By JOHN T. BENNETT
WASHINGTON — A massive US government spending bill introduced Monday evening would ramp up war spending for the first time in four years, and it includes billions for new weapon systems.
A trillion-dollar, government-wide omnibus spending measure crafted by the Republican and Democratic leaders of the House and Senate Appropriations committees includes $5 billion more for America’s overseas conflicts than requested by the White House.
Included in the $85 billion war-funding section, also called the overseas contingency operations (OCO) budget, is more than $6 billion in procurement funds spread across the Defense Department.
“It appears Congress used the OCO loophole to increase the base defense budget without breaching the budget caps they just agreed to,” said Todd Harrison of the Center for Strategic and Budgetary Assessments.
“The cuts from [operations and maintenance accounts] and procurement in the base budget were largely offset by corresponding increases in the OCO budget, which doesn’t count against the budget caps,” he said. “This is nothing new — Congress and DoD have been using this tactic to soften the impact of budget constraints for several years now.”

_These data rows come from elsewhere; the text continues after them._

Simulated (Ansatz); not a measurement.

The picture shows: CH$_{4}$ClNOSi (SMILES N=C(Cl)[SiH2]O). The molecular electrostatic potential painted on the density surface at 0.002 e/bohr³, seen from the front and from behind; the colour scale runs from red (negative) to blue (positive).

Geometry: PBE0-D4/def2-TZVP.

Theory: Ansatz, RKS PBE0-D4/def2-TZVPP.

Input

The proposed war-funding hike would, if approved by both chambers this week and signed by President Barack Obama, swell the OCO account over the previous year’s level for the first time since 2010. That year, the war account received around $160 billion, up from just over $140 billion in 2009, according to the Council on Foreign Relations. The war account has been steadily shrinking since then.
Lawmakers were able to use the OCO account, which is immune from sequestration cuts, to provide the Pentagon some relief from another across-the-board cut (about $20 billion) from its coming 2014 allocation.
The biggest recipient of OCO procurement funds would be the Air Force, which would get $2.5 billion for its “other procurement” account. The National Guard and Reserve also would score big, receiving $1 billion “for procurement of aircraft, missiles, tracked combat vehicles, ammunition, other weapons and other procurement,” according to the omnibus bill.
Mirroring the base Pentagon budget section of the omnibus, the OCO section features $669 million for Army aircraft purchases. The Army also would receive $653 million to buy other equipment, and a $128.6 million allotment for missiles.
Within those accounts, $386 million is slated for Boeing CH-47 helicopters; $142 million for Boeing AH-64 Apache helicopters; $54 million for Lockheed Martin Hellfire missiles; and $117 million for upgrades to Bell OH-58 helicopters.
One analyst and industry consultant said the Army and industrial base will benefit from the aircraft funds.
“The Army’s revised base budget for 2014 cuts procurement by 10 percent from the original request, so the additional funding under OCO for rotorcraft purchases is important to sustaining a viable industrial base,” said Loren Thompson of the Lexington Institute. “Boeing Vertical [the new name of its rotorcraft unit] and Bell Helicopter Textron look to be major beneficiaries of OCO procurement funds.”
Several groups are not as upbeat about the larger war-spending account, however.
A coalition of nearly 30 watchdog and anti-war groups, in a statement issued Tuesday, said, “Congress and the Pentagon are using the OCO as a ‘slush fund’ to pad the department’s budget and avoid spending reductions.” The groups say Congress “should not be artificially increasing the Pentagon’s budget with accounting tricks, but should instead be targeting wasteful and unnecessary spending.”
“Members of both parties and both chambers have once again failed the American taxpayer by increasing the Overseas Contingency Operations account,” David Williams, president of one of the groups, Taxpayers Protection Alliance, said in the statement. “There is no excuse for a $5 billion increase to OCO especially in a time of belt tightening throughout the federal government.”
The bill also proposes $211 million for the Navy’s aircraft procurement account, and $125 million for total Marine Corps procurement.
The war-funding bill calls for $57 million for AV-8B Harrier jet work; $49 million for electronic countermeasures; $35.5 million for Boeing-built F/A-18 fighters; $20.7 million for electronic warfare items for Marine air-ground task force aircraft; and $13 million for Northrop Grumman MQ-8 Fire Scout drone helicopters.
The Air Force, notably, would get fewer OCO dollars for aircraft than the Army: $188.8 million. The air service also would receive $24.2 million for missiles.
Within the former, the bill calls for $73 million for one CV-22 Osprey tilt-rotor aircraft. In the latter, $24.2 million would buy new Hellfire missiles.
The Hellfire missile and Predator drone have become a symbol of the Obama administration’s aggressive targeted killing program of al-Qaida leaders and operatives from Pakistan to Yemen and elsewhere.